Tuesday 30 April 2019

Mr Denning Drives North - 1951 film review

It's a long time since I read Alec Coppel's novel Mr Denning Drives North, but I remembered it as a decent suspense story, and this prompted me to watch the film version, made in 1951, a couple of years after the book appeared. Coppel was a capable writer, with a particular gift for dialogue and building tension. He was one of the writers of Vertigo, one of the finest of all crime films - some would say the finest.

The protagonist is played by John Mills, who as ever is a thoroughly decent Englishman. He's well off, happily married, and has an attractive daughter. But at the start of the film, he's plagued by nightmares, and it appears that he has a guilty conscience. It's soon clear that he's implicated in a murder case, and before long he confesses the truth to his wife, played by Phyllis Calvert.

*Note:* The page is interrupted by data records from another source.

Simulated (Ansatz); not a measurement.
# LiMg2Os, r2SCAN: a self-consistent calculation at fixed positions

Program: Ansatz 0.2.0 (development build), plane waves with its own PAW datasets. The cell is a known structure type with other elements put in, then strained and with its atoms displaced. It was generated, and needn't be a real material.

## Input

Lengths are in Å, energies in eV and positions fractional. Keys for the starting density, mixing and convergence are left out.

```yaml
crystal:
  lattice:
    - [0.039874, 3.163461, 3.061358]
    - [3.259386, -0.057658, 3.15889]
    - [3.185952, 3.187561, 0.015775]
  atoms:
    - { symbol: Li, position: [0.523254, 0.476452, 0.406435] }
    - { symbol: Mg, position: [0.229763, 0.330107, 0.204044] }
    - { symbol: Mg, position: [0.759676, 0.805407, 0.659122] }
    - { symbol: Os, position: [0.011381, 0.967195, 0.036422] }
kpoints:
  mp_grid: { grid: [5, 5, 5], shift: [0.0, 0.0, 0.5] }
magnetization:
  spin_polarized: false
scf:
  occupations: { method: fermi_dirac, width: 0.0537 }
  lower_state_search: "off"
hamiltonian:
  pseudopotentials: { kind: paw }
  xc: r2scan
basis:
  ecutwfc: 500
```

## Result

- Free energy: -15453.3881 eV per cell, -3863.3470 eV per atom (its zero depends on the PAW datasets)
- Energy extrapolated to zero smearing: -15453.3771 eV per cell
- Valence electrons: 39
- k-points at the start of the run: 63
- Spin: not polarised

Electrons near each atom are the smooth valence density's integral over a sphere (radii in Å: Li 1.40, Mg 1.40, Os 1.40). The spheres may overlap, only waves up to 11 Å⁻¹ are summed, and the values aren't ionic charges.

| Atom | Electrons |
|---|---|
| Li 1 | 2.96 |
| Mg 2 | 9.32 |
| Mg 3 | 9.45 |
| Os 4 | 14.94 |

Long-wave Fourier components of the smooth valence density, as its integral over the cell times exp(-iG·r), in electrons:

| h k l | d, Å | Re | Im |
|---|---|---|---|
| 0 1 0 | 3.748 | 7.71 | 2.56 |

His daughter had fallen for a loathsome chap, played by Herbert Lom, and Denning wanted to buy off the blackguard. He persuades him to write a letter breaking off the relationship, on payment of £500, but when he feels that his daughter's honour is insulted, he hits the chap, who falls on the hearth and dies. Manslaughter rather than murder, I'd have thought, but our hero makes the first of several extremely foolish decisions when he decides to cover up the crime.

He doesn't actually drive all that far north to dispose of the corpse; the southern reaches of the Home Counties, by the look of things. But the plot thickens when the body disappears. Denning continues to behave so foolishly that I found it rather difficult to root for him, but I did admire the way in which Coppel piled on the complications. It's a crafty story, and the film benefits from a good cast, with Wilfred Hyde White especially entertaining as a mortuary attendant. Bernard Lee plays a good natured cop, and Sam Wanamaker is a young American patents lawyer who falls for Denning's daughter and unwittingly does his utmost to bring Denning's crime to the attention of the authorities. It's pretty good entertainment.